Charles A. Moose

Charles A. Moose left the police force to write a book about the search for the D.C.-area snipers. (Sun photo by Andre F. Chung / September 14, 2003)

BETHESDA - Charles A. Moose, who famously battled the press during last fall's sniper manhunt and claims in his new book that the media's conduct contributed to five shootings, is now pitching his book like any other celebrity - in the media.

He may need them now, but he still doesn't respect them.

In an interview during the weekend, at the beginning of a monthlong media blitz that will include an appearance on The Tonight Show with Jay Leno, Moose said to two reporters: "I respect the fact that you're not a criminal and I'm glad you're working, but I don't really like what you do."

The former Montgomery County police chief's book, Three Weeks in October, comes out today, and Moose will do what it takes to sell it - even if it means placing himself in the center of the spotlight he shunned during the sniper shootings almost one year ago.

He will appear on NBC's Today Show this morning and CBS' Early Show tomorrow, then return to Washington for local television. Later this week he will fly to Los Angeles to chat with Jay Leno - he is a little nervous about that - before returning to New York for radio interviews.

The 322-page book tells, in alternating chapters, the story of last fall's shootings and of Moose's personal history - his childhood in rural North Carolina and his rise through the Portland, Ore., Police Bureau.

Moose, 50, writes of feeling "under siege" after the initial spate of killings, and says the shooting of a boy outside his middle school in Bowie left him feeling "as depressed as I've ever been." The book also reveals details about the crimes that have not been previously disclosed:

  • The sniper suspects who were eventually arrested, John Allen Muhammad and Lee Boyd Malvo, watched from nearby as the task force charged into a Richmond, Va., gas station and arrested two undocumented immigrants who had been using a pay phone and driving a white van.

    Moose writes, "One report I heard said that one of the snipers had made the telephone call, hung up, stepped across the street to buy a candy bar and was standing on the sidewalk eating it when the task force arrived. He stood and watched as the two unfortunate illegal aliens were arrested."

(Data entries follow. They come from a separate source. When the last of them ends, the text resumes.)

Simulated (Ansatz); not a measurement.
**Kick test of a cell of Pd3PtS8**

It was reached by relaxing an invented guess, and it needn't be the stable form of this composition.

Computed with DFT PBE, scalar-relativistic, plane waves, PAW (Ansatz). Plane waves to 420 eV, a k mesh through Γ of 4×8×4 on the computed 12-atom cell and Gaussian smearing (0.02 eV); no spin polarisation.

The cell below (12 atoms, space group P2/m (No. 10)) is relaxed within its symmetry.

  • Mildred Muhammad, the ex-wife of John Allen Muhammad, had worked at a Michael's craft store. Several shootings were in Michael's parking lots, or near them. Moose called the connection only a "weird puzzle piece" and would not say if it points to a motive in the shootings.

  • The snipers stuffed blue socks into the holes they had cut in the trunk of their car - one for the .223-caliber Bushmaster rifle and one for its scope - so they wouldn't be so conspicuous.

  • Malvo was supposed to be the lookout on the morning the suspects were arrested at a Frederick-area rest stop, but he fell asleep. Members of the task force were able to move in on the car and arrest the suspects without resistance.

    Moose writes that the relief he felt from the arrests was tempered by the reality that 10 people had been killed and three wounded, and his wish was that he could have stopped the killing sooner. This was brought home when he met with the victims' families the day of the arrest.

    Feeling the loss

    "It was very real for me, seeing the pain these families felt, feeling the loss they had experienced. It made the case all the more human and horrible," he wrote. "It also made it impossible, somehow, for me to feel any jubilation about solving the crime."

    In the three intense weeks leading to the arrest, Moose wondered if the police would ever catch the suspects - and if he would keep his job. If the shootings continued for another week, he figured, people would have been calling for him to step down.

    "I often thought during this period, This is probably the last job I'll have in law enforcement," he wrote.

    Book deal

    As it turns out, Moose stayed on as Montgomery County police chief until June, when controversy over his book deal forced his resignation. The county's ethics commission ruled in the spring that his taking money from a book publisher violated a law that forbade county officials from profiting from their jobs.